- The E-Mail Marketing team is delighted to announce that 19% of customers opened the e-mail campaign, compared with 18% last year. 32% of those who opened the e-mail campaign clicked through to the website, and 2.98% of those customers purchased something online (spending $165 each), yielding a $-per-email of $0.30, a full two cents better than last year. The CMO (Chief Marketing Officer) asks if the e-mail campaign drove store traffic, the e-mail marketing team stares at the CMO, unable to answer. The CMO asks if the campaign was profitable or not ... again, no answer.
- The Catalog Marketing team appears embarrassed to share results. Response rates dropped from 2.2% to 1.9%. The catalog drove $3.10 to the phone, online, and store channels, and drove a total of $743,000 profit, compared to $840,000 last year. The CMO demands that the catalog marketing team improve their performance, and wants an action plan to do so by May 1.
- The Online Marketing team had budgets frozen at $100,000, in spite of the fact that they caused 22,400 orders at a CPA of less than $5. The CMO asks if this activity was profitable, the online marketing directors thinks so, but can enthusiastically say that the CPA was $13 last year.
- The Retail Field Marketing team thought the newspaper inserts were well executed, and that the radio ads were funny. The CMO praises this team for moving advertising in a "brand-right" direction.
- The Web Analytics team suggests that traffic increased 9.2% vs. last year, conversion rate increased from 2.44% last year to 2.56% this year, and that average order value improved from $175 to $181. The CMO asks why the website performed better, the "WA" team suggest a well-designed landing page. The CMO asks if the website drove more retail sales or less retail sales compared with last year, the "WA" team do not offer an answer.
- The Social Media team noted that there were 147 references to the sale event this year, 104 positive, 43 negative, for a net score of 61. Last year, there were 96 references to the event, 63 positive, 33 negative, for a net score of 30. The most common complaint was a lack of pricing parity between the website and the catalog ... the website took steeper markdowns once the first three days of the sale indicated that results were well below forecast.

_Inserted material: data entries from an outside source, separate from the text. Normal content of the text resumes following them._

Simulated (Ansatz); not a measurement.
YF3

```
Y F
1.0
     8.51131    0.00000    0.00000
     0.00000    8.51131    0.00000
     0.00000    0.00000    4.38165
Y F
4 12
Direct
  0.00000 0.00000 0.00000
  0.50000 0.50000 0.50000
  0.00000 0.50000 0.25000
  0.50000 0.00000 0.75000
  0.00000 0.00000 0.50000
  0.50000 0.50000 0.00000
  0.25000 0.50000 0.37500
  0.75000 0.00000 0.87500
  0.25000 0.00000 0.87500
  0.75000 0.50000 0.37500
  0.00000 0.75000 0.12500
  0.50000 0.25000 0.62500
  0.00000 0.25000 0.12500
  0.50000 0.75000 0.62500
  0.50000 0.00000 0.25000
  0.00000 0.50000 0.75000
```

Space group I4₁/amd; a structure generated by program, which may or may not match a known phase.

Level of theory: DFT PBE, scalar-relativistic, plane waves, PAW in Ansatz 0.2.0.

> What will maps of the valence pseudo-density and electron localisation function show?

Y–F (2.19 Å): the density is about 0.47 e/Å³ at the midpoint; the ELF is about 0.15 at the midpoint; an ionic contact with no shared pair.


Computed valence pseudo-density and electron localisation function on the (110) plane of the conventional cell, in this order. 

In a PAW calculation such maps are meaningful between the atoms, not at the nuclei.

- The Business Intelligence team analyzed customer behavior during the sale event. They noticed that comparable customers spent the same amount this year as last year, across channels, indicating customers abandoned catalog marketing for store purchases. The CMO notes that retail comp store sales decreased by nine percent, so this finding doesn't make any sense. The "BI" team is asked to go back to the drawing board, and see if there are errors in the database that cause this contrary business finding. The Business Intelligence team says that sales decreased because of a fifty percent decrease in new customers during the sale event. Since the catalog and online marketing teams increased their customer acquisition budget, and the retail field marketing team did more radio advertising than last year, folks generally don't believe the results. The Business Intelligence team also comments that the e-mail campaign drove an additional $0.12 into stores, based on mail/holdout results, but nobody believes this finding, because comp store sales decreased. The BI team also shares that the share of multichannel buyers purchasing during this event actually increased, though nobody believes this result because comp store sales decreased.
- The CMO asks if this attempt at integrated marketing "worked". Was this a successful multichannel marketing campaign? The team believes that the catalog marketing effort really dragged down the performance, or it would have been a successful campaign.
- The CMO asks for a total sales and total profit comparison, this year vs. last year. Nobody takes leadership on this topic, as all in the room feel they don't have the "systems in place" to accurately calculate this for the CMO.
- The CMO agrees to outline the performance of all activities "on the back of an envelope", estimating the profit of all activities. The Business Intelligence team is worried about "double counting" transactions, though nobody really understands what this concern is all about.
What is wrong with this meeting?
What metrics should be used to analyze the results, this year vs. last year?
Who should own measurement of this event?
Who should be responsible for determining the advertising budget for next year's event? What additional data do you need to properly allocate advertising dollars across e-mail, catalog, online, newspaper, and radio?
What is your Rx, your prescription, for analyzing the next sale period in late June?